Le Creuset Griddle - does it need to be seasoned?
I just received a Creuset cast-iron griddle as a gift. My question is... does it need to be pre-seasoned? The box it came in didn't have any instructions from the manufacturer. It doesn't look like typical cast iron, I'm assuming it may have some kind of coating but I really don't know.
If anyone out ther has one, did you season before using? If not, do you wish you had? And, if it doesn't have to be seasoned like typical cast-iron, how should I go about cleaning it?

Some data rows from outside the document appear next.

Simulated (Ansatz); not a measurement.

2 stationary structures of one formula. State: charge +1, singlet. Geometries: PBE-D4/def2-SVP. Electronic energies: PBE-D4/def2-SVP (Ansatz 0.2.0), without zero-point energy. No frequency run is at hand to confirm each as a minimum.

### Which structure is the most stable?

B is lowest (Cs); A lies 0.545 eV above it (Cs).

Oh, and a bonus question... the Le Creuset Dutch Oven DID come with instructions from the manufacturer. They specifically said to NOT heat the Oven without oil or fat in it first. I always thought you were supposed to pre-heat the pot, then add oil. When I look on the Creuset website it says to do just that.... so, which one is right?
Thanks for any/all help!
I used the griddle for the first time this past weekend and it was just fanstic, but painful to clean.
On Saturday I cooked pancakes which this baby was just made for. They cooked quickly, evenly and came out great. I was able to fit 6 full sized flapjacks on the griddle at the same time and cook up a batch in just a few minutes. This is perfect for cooking a big breakfast for a number of people. The cleanup wasn't too bad, but a few of the pancakes left black spots on the griddle that wouldn't come off with soap and water. No big deal, they're just dark marks and they don't have a texture or smell.
On Sunday I grilled shrimp on the grill side of the pan. Again, it heated very evenly and allowed me to cook a large batch of shrimp with very little oil (As opposed to stir frying or cooking in a pan with oil). This time the clean-up was difficult. In addition to a few black spots, a light brown, very thin "crust formed in some of the grooves of the pan. If I scratched it with my finger I could get some of it off, but soap and water would not remove it. I know the pan is supposed to form a patina, and I believe this is what is happening, but if you put your nose right up to the grill, it leaves a smell. I don't think it'll be too harmful to the food, but time will tell.
Overall the griddle performed wonderfully, I just hope the patina isn't a detriment.
I have a Le Creuset Griddle pan and was told by the sales rep to my store that it is indeed enamelled but with black enamel. No seasoning required but it does require the same care as the regular enamel.
To clean the griddle I use just warm soapy water with a special scratchy sponge made for non stick surfaces because it is very gentle.
My Creuset instructions say to heat before adding oil.I have always done that and have had no problems.
Thanks applejuice! Would you happen to have the name brand or the special scratchy sponge? Seeing as these presents are wedding gifts I'd like to take extra-special care of them. It'd be very cool to keep these pieces in good shape for my lifetime... maybe hand them down to kids/grandkids :)
I think they are made R.S.V.P Endurance. They are called Non-stick scrubber. You can get them at Amazon.com but I got mine from the kitchen store down the street.
Enjoy your Creuset. I love mine so much if I pass them down to the grandkids I would probably have to buy new ones unless I just put them in the will :)
Basically I think that the formula of their 'iron' incorporates something that makes even the "uncoated grill pans" more rust resistant than typical cast iron. Of course enamel coating makes the outside of the pan less maintenance intensive. Despite the fact that the enamel is fired at very high temperature I think the cautions against heating the pan empty are to prevent damage due to thermal shock of putting cold food into a hot pan. Similarly that is why they warn against EVER using high heat even with the grill/griddle pans.